It's there.
It's there in the half trillion Euros pumped into an already dead European financial system at Christmas by the European Central Bank. It's there in the half trillion Euros that the ECB is going to pump in next month. It's there in the trillions upon trillions of dollars pumped into the system by the Fed, and the hundreds of billions of pounds pumped into system by the Bank of England.
All this money printing is supposed to be increasing the availability of credit. Except it isn't. The bankrupt Inter-Alpha Group banks are hoarding it - in Europe to the tune of over €500 billion. The banks are in a blind panic, hanging onto every penny they can get their grubby mits on. It's that fact alone which has created a temporary downward pressure on prices.
As a result of that downward pressure, the real economy is grinding to a halt.
Britain has "slipped into recession", we're told. What a joke that is, as a quick walk along any of our high streets will demonstrate. For a consumer society, we are becoming extremely lacking in anything to consume, as our high streets become increasing devoid of any actual shops. Those that exist are trying to drum up a few crumbs of business with 70% discounts. Is this sustainable?
And here's the danger. The hyperinflation is there, now. It has been there since before this bailout process began.

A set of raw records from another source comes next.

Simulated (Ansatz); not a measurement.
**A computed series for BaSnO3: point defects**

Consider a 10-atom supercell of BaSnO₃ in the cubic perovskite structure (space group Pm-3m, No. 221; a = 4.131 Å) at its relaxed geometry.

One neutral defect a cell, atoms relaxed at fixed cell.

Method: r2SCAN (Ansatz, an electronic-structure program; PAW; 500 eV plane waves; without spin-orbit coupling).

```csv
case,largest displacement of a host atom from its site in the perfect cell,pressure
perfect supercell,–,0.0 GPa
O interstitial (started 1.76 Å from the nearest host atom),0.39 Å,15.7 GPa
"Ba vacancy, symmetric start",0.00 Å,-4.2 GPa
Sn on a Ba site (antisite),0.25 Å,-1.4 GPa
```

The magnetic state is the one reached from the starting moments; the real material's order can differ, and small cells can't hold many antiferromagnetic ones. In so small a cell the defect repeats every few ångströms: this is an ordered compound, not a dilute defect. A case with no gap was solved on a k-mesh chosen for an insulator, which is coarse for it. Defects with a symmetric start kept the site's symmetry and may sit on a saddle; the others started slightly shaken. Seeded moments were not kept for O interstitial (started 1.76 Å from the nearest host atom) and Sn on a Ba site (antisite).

In fact, we are in the final stage just before it kicks us all in the face. The "consumer price index", that bastion of lies, is falling, mostly because of energy price falls as a result of fluctuations in the commodities markets, and all those 70% off signs. The sustained, heavy, downward pressure on prices in the high street is having a direct effect - shops are closing.
What happens when they have all closed, and all we are left with is a couple of major supermarket chains? What will be the effect of the lack of competition? What will happen when all the distribution companies have closed down because there are no shops to distribute to? What will happen when the manufacturers can no longer afford to pay even their child labour costs? What will happen when all this is combined with a collapse of confidence in national, or, at least initially, one particular international currency?
Prices are going rise, significantly, soon, as the supply and demand equation kicks in. Another link in the systemic collapse chain will have been forged. Once that upward price pressure has begun, it will be unstoppable.
Could this be why China is willing to take the risk of handing its currency over to the City of London in an effort to turn it into a reserve currency? Perhaps, sitting on over three trillion dollars in foreign reserves, China feels it has nothing left to lose?